How do I find z using the theorem of De Moivre

I was going through some old work sheets and couldn't seem to do this one for some reason...

If $\displaystyle z^2=2-2i$ find $\displaystyle z$ using the theorem of De Moivre.

What I did:

$\displaystyle z=\sqrt{2-2i}$

$\displaystyle 8^{\frac{1}{4}} (cis\left(\frac{7\pi}{8}\right))$

I assume I would find values for $\displaystyle cos\left(\frac{7\pi}{8}\right)$ and $\displaystyle sin\left(\frac{7\pi}{8}\right)$ and then I would be done right? Assuming this is what I am supposed to do, how do I solve for the angle $\displaystyle \frac{7\pi}{8}$?

Thanks.

Re: How do I find z using the theorem of De Moivre

Quote:

Originally Posted by

**terrorsquid** I was going through some old work sheets and couldn't seem to do this one for some reason...

If $\displaystyle z^2=2-2i$ find $\displaystyle z$ using the theorem of De Moivre.

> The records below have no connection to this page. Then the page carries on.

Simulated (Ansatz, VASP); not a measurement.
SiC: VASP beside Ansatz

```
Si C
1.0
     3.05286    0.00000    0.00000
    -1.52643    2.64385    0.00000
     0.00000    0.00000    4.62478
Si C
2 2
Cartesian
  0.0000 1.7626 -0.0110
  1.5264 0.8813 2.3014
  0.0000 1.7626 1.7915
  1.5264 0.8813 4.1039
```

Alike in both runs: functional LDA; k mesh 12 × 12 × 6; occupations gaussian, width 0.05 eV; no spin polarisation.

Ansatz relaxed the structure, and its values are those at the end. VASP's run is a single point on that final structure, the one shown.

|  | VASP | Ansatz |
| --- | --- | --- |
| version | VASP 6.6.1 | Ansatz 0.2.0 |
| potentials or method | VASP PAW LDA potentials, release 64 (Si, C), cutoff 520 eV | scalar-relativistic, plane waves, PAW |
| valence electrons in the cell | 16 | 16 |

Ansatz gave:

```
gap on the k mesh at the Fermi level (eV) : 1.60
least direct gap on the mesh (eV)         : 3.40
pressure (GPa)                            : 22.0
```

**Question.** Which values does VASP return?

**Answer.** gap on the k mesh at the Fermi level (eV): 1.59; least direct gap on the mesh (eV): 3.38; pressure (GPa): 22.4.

Let $\displaystyle z^2=2-2i=\sqrt{8}\exp \left( {\frac{{ - \pi i}}{4}} \right)$

so $\displaystyle z=\omega = \sqrt[4]{8}\exp \left( {\frac{{ - \pi i}}{8}} \right)$

If $\displaystyle \varsigma = \exp \left( {\pi i} \right)$ then the two roots are $\displaystyle \omega\cdot\varsigma^k,~k=0,1~. $

Re: How do I find z using the theorem of De Moivre

Quote:

Originally Posted by

**terrorsquid** I was going through some old work sheets and couldn't seem to do this one for some reason...

If $\displaystyle z^2=2-2i$ find $\displaystyle z$ using the theorem of De Moivre.

What I did:

$\displaystyle z=\sqrt{2-2i}$

$\displaystyle 8^{\frac{1}{4}} (cis\left(\frac{7\pi}{8}\right))$

I assume I would find values for $\displaystyle cos\left(\frac{7\pi}{8}\right)$ and $\displaystyle sin\left(\frac{7\pi}{8}\right)$ and then I would be done right? Assuming this is what I am supposed to do, how do I solve for the angle $\displaystyle \frac{7\pi}{8}$?

Thanks.

$\displaystyle \displaystyle |2 - 2i| = \sqrt{2^2 + (-2)^2} = \sqrt{8} = 2\sqrt{2}$ and $\displaystyle \displaystyle \arg{(2-2i)} = -\arctan{\frac{2}{2}} = -\frac{\pi}{4}$.

So $\displaystyle \displaystyle 2 - 2i = 2\sqrt{2}\,\textrm{cis}\,\left(-\frac{\pi}{4}\right)$.

You have

$\displaystyle \displaystyle \begin{align*} z^2 &= 2\sqrt{2}\,\textrm{cis}\left(-\frac{\pi}{4}\right) \\ z &= \left[2\sqrt{2}\,\textrm{cis}\left(-\frac{\pi}{4}\right)\right]^{\frac{1}{2}} \\ &= \sqrt{2\sqrt{2}}\,\textrm{cis}\left[\frac{1}{2}\left(-\frac{\pi}{4}\right)\right] \\ &= \sqrt[4]{8}\,\textrm{cis}\left(-\frac{\pi}{8}\right) \\ &= \sqrt[4]{8}\left[\cos{\left(-\frac{\pi}{8}\right)} + i\sin{\left(-\frac{\pi}{8}\right)}\right] \\ &= \sqrt[4]{8}\left[\cos{\left(\frac{\pi}{8}\right)} - i\sin{\left(\frac{\pi}{8}\right)}\right]\end{align*}$

You will need to use half angle identities to evaluate these exactly.

There is also another square root. You should know that square roots are evenly spaced about a circle, so these two square roots will have the same magnitude and are separated by an angle of $\displaystyle \displaystyle \pi$, so the other square root is

$\displaystyle \displaystyle \begin{align*} \sqrt[4]{8}\,\textrm{cis}\left(\pi - \frac{\pi}{8}\right) &= \sqrt[4]{8}\left[\cos{\left(\pi - \frac{\pi}{8}\right)} + i\sin{\left(\pi - \frac{\pi}{8}\right)}\right] \\ &= \sqrt[4]{8} \left[ -\cos{ \left(\frac{\pi}{8}\right) } + i \sin{ \left ( \frac{\pi}{8}\right) } \right]\end{align*}$

and you should have those values from the first square root :)